Fulbright Feature: Abe Kipnis ’19

Written by Abe Kipnis ’19 with Inayah Bashir

Headshot photo of Abe Kipnis

Abe Kipnis ‘19, a physics and College of Integrative Sciences major, won a Fulbright grant to Finland for 2020-2021 to pursue a Master’s degree in Computational Engineering and Technical Physics at the Lappeenranta-Lahti University of Technology (LUT). (Click to read about Wesleyan’s other 2020 Fulbrighters).

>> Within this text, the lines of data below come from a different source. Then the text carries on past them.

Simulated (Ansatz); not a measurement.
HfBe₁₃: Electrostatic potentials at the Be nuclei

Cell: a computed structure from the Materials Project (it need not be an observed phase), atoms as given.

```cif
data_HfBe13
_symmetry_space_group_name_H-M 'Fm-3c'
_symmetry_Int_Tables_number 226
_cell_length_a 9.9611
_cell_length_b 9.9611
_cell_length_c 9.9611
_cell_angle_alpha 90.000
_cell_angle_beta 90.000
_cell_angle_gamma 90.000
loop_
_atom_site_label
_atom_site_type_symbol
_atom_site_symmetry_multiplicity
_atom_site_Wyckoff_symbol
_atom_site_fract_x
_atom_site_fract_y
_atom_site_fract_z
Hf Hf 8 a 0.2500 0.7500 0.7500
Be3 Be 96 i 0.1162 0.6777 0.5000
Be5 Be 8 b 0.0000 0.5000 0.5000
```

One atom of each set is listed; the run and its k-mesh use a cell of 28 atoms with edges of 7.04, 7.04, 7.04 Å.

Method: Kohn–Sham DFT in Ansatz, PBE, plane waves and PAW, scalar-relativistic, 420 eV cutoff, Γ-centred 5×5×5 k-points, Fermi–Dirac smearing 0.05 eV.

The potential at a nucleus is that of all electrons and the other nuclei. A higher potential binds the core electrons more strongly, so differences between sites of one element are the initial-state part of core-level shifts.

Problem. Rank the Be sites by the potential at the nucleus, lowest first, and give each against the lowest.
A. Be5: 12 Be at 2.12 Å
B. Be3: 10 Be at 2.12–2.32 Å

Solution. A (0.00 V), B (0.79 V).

The Fulbright U.S. Student Program is a federally funded program established by Senator J. William Fulbright after World War II to promote “international good will through the exchange of students in the fields of education, culture, and science.” It is open to graduating seniors and recent alumni from any academic background who are U.S. citizens. The Fulbright offers several types of opportunities: research, creative work, graduate study, and English teaching. Ultimately, it provides an opportunity for American graduates to engage in a cultural and academic exchange in a global community. Wesleyan students and alumni have won Fulbright grants each year, and we were named a Fulbright top-producing institution for 2019-2020.

We asked Abe to tell us about his motivation and program choice and to share his advice for potential future applicants. Here is what he said:

My motivation: I wanted to travel and see the world before working full time or diving into a physics or materials science PhD program.  I chose my country through a chance encounter at the 2019 APS March Meeting, the biggest conference for physicists in the US. I dropped in on a lecture on theoretical band structure calculations of a novel bio-solar cell, and the professor mentioned that his school was always looking for new applicants. Finding out that the Fulbright program offered a travel grant, 9 month stipend, and full scholarship to study there made the prospect look very attractive. In deciding to apply, I thought it was a moonshot, since I had no travel experience in undergrad, and I didn’t have anything close to a 4.0 GPA. I decided to go along with it, since I was getting great support from the Fries Center for Global Studies with crafting my story, I would be able to use the essays in other applications, and I was enjoying the writing process.

My course of study is a two year masters program in Computational Engineering and Technical Physics, with a minor in Renewable Energy and Energy Efficiency, from Lappeenranta University of Technology (LUT) in Lappeenranta, Finland. LUT’s curricula, centered around clean energy and water, circular economy, and sustainable business and technology are what attract me to the school. In the CIS colloquium my senior year, I enjoyed discussing research problems that focused on global issues related to climate change, so I was excited to find a school where I would be able to continue these conversations while learning technical skills. I plan to use the Fulbright to discuss and develop new global sustainable practices with diverse groups of students, and engage in sustainable materials science research with relevant subject matter experts.

Advice for future applicants: Reach out to other applicants in the same cycle. Get in contact with current grantees in your proposed country, ask them questions, and take a look at their essays. Try to identify, rather than compare, with their stories. Watch the YouTube videos on how to write a good Fulbright essay, and go through many drafts each of your personal statement and statement of purpose. I had friends, family, and academic advisors read my application. Look a little bit into the country’s culture, history, politics, language. Treat the application process as a learning experience.